Installed desktop builds can update in place via Help → Check for updates; the CLI is updated by downloading the latest gclo-cli-win-x64.zip from the releases page.

Reporting a vulnerability

Please do not open a public issue for security problems.

This repository has GitHub private vulnerability reporting enabled. To report a vulnerability:

  1. Go to the repository's Security tab.
  2. Click "Report a vulnerability" (or use the direct link: new security advisory).
  3. Describe the issue, how to reproduce it, and the impact you see. A minimal reproduction is enormously helpful.

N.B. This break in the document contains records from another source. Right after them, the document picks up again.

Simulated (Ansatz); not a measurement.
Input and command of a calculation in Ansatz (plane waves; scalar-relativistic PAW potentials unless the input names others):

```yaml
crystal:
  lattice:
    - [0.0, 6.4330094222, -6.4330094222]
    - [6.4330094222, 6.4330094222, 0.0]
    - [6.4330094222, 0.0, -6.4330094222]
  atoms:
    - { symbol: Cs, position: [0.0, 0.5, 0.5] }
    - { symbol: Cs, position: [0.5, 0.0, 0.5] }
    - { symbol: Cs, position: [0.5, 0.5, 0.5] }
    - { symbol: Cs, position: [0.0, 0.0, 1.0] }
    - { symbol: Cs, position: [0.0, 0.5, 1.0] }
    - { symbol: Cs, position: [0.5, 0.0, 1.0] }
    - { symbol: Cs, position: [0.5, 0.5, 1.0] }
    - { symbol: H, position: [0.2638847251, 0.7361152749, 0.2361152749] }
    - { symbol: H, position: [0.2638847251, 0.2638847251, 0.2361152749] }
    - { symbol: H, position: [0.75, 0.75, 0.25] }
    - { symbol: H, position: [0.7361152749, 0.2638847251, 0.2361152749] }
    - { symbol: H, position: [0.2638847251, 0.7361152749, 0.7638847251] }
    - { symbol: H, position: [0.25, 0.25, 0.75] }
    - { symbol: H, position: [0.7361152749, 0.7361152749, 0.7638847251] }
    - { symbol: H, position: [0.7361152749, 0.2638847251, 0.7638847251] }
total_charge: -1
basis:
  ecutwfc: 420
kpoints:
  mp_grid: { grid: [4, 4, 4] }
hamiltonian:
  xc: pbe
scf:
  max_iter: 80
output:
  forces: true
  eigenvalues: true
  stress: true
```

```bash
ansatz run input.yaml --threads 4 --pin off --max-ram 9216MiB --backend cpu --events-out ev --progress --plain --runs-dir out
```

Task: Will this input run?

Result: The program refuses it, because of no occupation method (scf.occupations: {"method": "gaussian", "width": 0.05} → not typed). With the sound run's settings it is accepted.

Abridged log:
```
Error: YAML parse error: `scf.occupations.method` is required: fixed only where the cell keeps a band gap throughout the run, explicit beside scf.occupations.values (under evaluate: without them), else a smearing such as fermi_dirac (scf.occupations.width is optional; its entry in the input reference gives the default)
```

That is the only reporting channel — there is no security email address.

What to expect

gclo is maintained by a single person in their spare time, so response times are best-effort rather than contractual:

  • You should normally get an acknowledgment within 7 days.
  • Confirmed vulnerabilities are fixed as fast as the maintainer reasonably can, and the fix ships in a new release (there is no backporting — see supported versions above).
  • Please allow a fix to be released before disclosing publicly. You will be credited in the advisory unless you ask not to be.

How gclo handles your GitHub token

gclo works with GitHub Personal Access Tokens, so token safety is part of the design:

  • Quick Sync tokens are kept in memory only. A token pasted into Quick Sync is used for the GitHub API and as the git HTTPS credential for the duration of the session, and is never written to disk, settings, or logs.
  • Saved-account tokens and the default token live in the Windows Credential Manager. When you save an account, or set a default token in Settings, the token is stored in the per-user Windows Credential Manager (DPAPI-protected), under a gclo:account:<id> target, and removed when the account or token is deleted. It is never written to settings.json, accounts.json, or any log — those files hold only non-secret metadata (organization, target folder, parallelism, theme, last-sync summary). This is why accounts are Windows-only.
  • The CLI refuses tokens on the command line. There is deliberately no --token <value> option; tokens are accepted only via environment variable (--token-env, default GITHUB_TOKEN), a file (--token-file), or standard input (--token-stdin). See docs/CLI.md.
  • Secret-scanning push protection is enabled on this repository, so credentials cannot be accidentally committed and pushed.

If you find any code path where a token can end up on disk, in a log, in process output, or on a command line, that is a vulnerability — please report it through the channel above.